Tag Archives: pride

more than i can handle

5 Jun

I’ve said it.

I’m pretty sure you’ve said it too.

“God won’t give you more than you can handle.”  

Really?

Really?

Pretty much every minute of the day, I have more than I can handle.

Not in an I’m-so-overwhelmed-that-I-can’t-function kind of way {well, sometimes!}

but in an I-need-the-power-of-Jesus-to-live-the-Christian-life kind of way.

The longer I’m a Christian, the more I see my complete and total need for him in every area of my life. There is not one moment of my day that I don’t need His strength and grace to get through.

Love my husband and kids? Need Him.

Be content? Need Him.

Homeschool effectively? Need Him.

Manage my time well? Need Him.

The list goes on and on…but you get the picture.

God does give me more than I can handle so that I am propelled to be totally dependant on Him.

Totally.

Because even in pulling off a “successful” day week without His help, my self-satisfaction rises up and I pat myself on the back for a job well done…apart from Him.

“For apart from me you can do nothing.”

Nothing.

So why do we think that self-sufficiency is so great?

Why is an independent attitude applauded?

No where in the Bible does it say, “My power is made perfect in independence” or “the Spirit helps us in our self-sufficiency.” As Christians, it is through our dependence on God that we are strengthened and equipped to live a life that pleases Him. And yet, I still want to do everything on my own.

Why?

Because of PRIDE.

Pride stops me from admitting my need for help.

Pride hinders me from being vulnerable.

Pride recoils at the thought of submitting to Someone Else’s authority.
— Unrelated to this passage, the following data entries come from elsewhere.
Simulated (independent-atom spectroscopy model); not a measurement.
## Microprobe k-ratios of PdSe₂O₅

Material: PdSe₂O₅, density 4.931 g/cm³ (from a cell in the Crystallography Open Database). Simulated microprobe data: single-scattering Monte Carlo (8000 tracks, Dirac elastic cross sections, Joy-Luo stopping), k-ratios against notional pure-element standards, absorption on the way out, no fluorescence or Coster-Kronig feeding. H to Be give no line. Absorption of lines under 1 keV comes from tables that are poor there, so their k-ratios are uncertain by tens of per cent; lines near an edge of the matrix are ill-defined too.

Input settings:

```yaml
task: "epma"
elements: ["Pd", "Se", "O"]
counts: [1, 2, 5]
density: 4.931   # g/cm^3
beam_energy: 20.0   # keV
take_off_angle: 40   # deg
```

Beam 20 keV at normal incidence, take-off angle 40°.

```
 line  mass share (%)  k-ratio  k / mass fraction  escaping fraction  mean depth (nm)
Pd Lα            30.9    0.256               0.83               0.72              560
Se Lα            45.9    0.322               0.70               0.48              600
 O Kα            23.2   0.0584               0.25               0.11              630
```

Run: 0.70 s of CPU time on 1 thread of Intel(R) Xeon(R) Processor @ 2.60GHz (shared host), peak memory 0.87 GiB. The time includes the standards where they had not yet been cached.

Because what it all comes down to is this:

To be dependant on God requires admitting that I am weak and imperfect. That apart from Him, I have no goodness of my own. And, that to be a follower of Christ, I must daily die to myself and fully rely on the Holy Spirit to live through me.

And the pride in me hates that.

The solution?

Humble myself before God.

Admit that I am weak and needy.

Receive the strength I need to tackle everything that comes my way.

It’s the only way to truly handle it all.